While placing sex or a lustful relationship within your film or book may be one of the easiest ways to make people want to see or read it, it is not always presented in an idealised way. Stories often need characters to go through hardship, by inserting a love interest and compressing a relationship, eventually leading to a hard break-up, in order to develop and strengthen the characters. This is especially applicable to long-running serial dramas, such as Breaking Bad (giving something for Jesse to lose) or Dexter (as something to fight for). Conversely, episodic television series can benefit from analysing love or at least lust. A perfect example is an episode of Becker in which a side character who is blind after a car accident questioning whether he should stay in a relationship with a blind woman. Works of art such as this force us to look at why we are in relationships, whether it be for aesthetic values, interpersonal understanding or sexual satisfaction. At the episode’s conclusion, the woman breaks up with him after learning that he is blind. Such a subversion of the typical love story should set a precedent for more in-depth observation in other mediums, looking at the ugly part of love rather than the ideal.

Ronn Moss as Ridge Forrester and Katherine Kelly Lang as Brooke Logan in The Bold and the Beautiful
Ronn Moss as Ridge Forrester and Katherine Kelly Lang as Brooke Logan in The Bold and the Beautiful (1987-present)

Perhaps the ugliest form of art concerning love is the soap opera, as it constantly contradicts itself about what love is. Infidelity and secrets are what fuels soap operas and they feed off suffering and heartbreak or the antithesis of love. For example, Brooke Logan from The Bold and the Beautiful has been married 13 times, even having a baby with her daughter’s husband. Therefore, it often shows love at its most realistic (albeit, highly exaggerated and dramatized), yet, no matter how much infidelity people have endured they still believe in fateful love. The central couple of Brooke Logan and Ridge Forrester from The Bold and the Beautiful, for example, have been married 7 times, still protesting that they were ‘meant to be together’. While soap operas are unrealistic in their over-the-top presentation and acting, they set a precedent for more toned-down presentations of the devastating consequences of love which are inevitable, rather than the perfect soppiness of romantic art.
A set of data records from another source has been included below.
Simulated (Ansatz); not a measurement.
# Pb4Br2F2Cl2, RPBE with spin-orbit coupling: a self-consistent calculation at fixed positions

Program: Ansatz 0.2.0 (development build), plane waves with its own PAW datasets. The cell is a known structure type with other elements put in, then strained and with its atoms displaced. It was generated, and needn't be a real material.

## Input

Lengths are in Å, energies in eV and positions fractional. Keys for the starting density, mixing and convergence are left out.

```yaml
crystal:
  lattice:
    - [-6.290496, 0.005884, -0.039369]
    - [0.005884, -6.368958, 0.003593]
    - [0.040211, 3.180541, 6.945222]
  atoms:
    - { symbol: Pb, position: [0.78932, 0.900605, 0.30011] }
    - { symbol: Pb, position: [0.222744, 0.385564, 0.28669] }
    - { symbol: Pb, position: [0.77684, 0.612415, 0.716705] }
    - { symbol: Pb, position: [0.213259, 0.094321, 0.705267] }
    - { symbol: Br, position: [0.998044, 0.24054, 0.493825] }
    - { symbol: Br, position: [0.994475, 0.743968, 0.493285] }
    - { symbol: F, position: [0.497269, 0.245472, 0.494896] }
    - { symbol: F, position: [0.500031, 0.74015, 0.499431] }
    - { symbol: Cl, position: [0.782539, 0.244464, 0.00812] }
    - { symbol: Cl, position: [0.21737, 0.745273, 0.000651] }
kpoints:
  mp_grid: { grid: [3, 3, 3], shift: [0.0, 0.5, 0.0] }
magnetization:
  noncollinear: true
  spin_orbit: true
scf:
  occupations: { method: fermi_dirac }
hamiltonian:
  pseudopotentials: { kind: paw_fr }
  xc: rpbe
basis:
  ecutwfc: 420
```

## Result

Art, at its purest, is the depiction of the ideal, as it aims to aesthetically please via the depiction of beauty. As art has been commercialised, this ideal has only been subject to more and more hyperbole. Love is also an ideal, and thus visual, aural, oral, written word or representations of other kinds of love have been attempted throughout the ages. However, as one’s idea of ‘love’ is constantly subject to change by one’s culture, experiences or other beliefs, artistic representation is instantly obsolete after its publication or release. Love or the widely held belief in ‘the one’ is only sustained by films and television shows. Yet, without it, perhaps, the world would descend into a chaotic world dependent on promiscuity. Whether one believes in ‘true love’ or not, the institutions of marriage, relationships and romantic love are too embedded in Western culture to be instantly eradicated. However, with the times of Whitney Houston being taken over by the likes of Beyoncé and Jason Derulo, it is evident that love has shifted from a romantic to a sexual origin. Therefore, art should try and gradually peter out the concept of love from popular art forms.

Expectations of love created by art rarely meet reality as Tom finds out in (500) Days of Summer (2009)
Expectations of love created by art rarely meet reality as Tom finds out in (500) Days of Summer (2009)

Relationships are never perfect, and thus, unconditional love does not exist (at least for an extended period of time). Therefore, art should reflect the imperfection of modern love and relationships, rather than repeating itself with the ‘boy meets girl’ formula. This idea continues to mislead countless numbers of people about what love is, which is not applicable to today’s world of homosexual, polygamous and promiscuous relationships. While art is the depiction of the ideal, art borne out of love should come from the deepest of feelings, rather than a recycled idea. While a picture of a heart and a sonnet from Shakespeare would correctly depict your feelings, it would not expose or describe them. So, perhaps, draw your Valentine a portrait or write them a short story and try to move away from the ideal of endless love. As Tom from (500) Days of Summer (2009) said, “What does that even mean, love?…It’s these cards, and the movies and the pop songs, they’re to blame for all the lies and the heartache, everything…People should be able to say how they feel, how they really feel, not y’know, some words that some stranger put in their mouth. Words like love, that don’t mean anything.”

What do you think? Leave a comment.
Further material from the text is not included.